US immigration agents double number of workplace raids, spreading fear and tearing families apart

Two months ago, as workers in a slaughterhouse in Eastern Tennessee went about their daily work breaking down carcasses and preparing meat for shipment, a swarm of federal agents surrounded the compound in what would become the largest workplace immigration raid the United States has seen in a decade.

With a helicopter droning overhead, agents from the IRS, Immigration and Customs Enforcement (ICE), and the Tennessee Highway Patrol blocked the roads leading to the slaughterhouse before arresting 97 undocumented workers, pulling breadwinners from their families and sending shockwaves through the quiet, rural community.

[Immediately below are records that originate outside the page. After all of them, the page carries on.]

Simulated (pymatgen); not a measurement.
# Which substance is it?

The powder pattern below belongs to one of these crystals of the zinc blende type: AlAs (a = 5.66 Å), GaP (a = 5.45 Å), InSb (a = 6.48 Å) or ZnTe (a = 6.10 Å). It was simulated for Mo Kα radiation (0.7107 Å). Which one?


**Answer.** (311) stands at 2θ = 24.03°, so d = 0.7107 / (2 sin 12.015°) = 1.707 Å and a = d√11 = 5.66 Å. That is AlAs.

Since President Donald Trump took office, ICE has put a renewed premium on workplace raids, and recently announced that it had “already” doubled the number of raids between October and May over the year before – a step towards its pronounced aim at quadrupling the rate practised by the previous administration.While the president and immigration officials praise these developments, residents in the communities impacted by these raids are largely left to pick up the pieces on their own afterward. They try to help those who have lost husbands and fathers to make ends meet without an important source of income, while rushing to maintain the social fabric in smaller communities suddenly engulfed in fear and concern as the effects of lost workers ripples through the economy.“One day you have your family. You’re just worried about how work is going to go. Then, all of a sudden, everything is gone and you don’t know what’s going to happen,” Yahel Salazar, 27, told The Independent. Her husband – 33-year-old Cristino Ramirez Santana, a Mexican national who came to the US about 16 years ago – was arrested in the Bean Station slaughterhouse raid in Tennessee alongside five in-laws. Ms Salazar is also from Mexico, and is a recipient of the Deferred Action for Childhood Arrivals programme, which Mr Trump has attempted to dismantle.

Since the raid on 5 April, Ms Salazar has had to cut back on her hours at a packing plant where she works to care for her two children, even though she needs the money now more than ever with her husband detained in a facility in Louisiana.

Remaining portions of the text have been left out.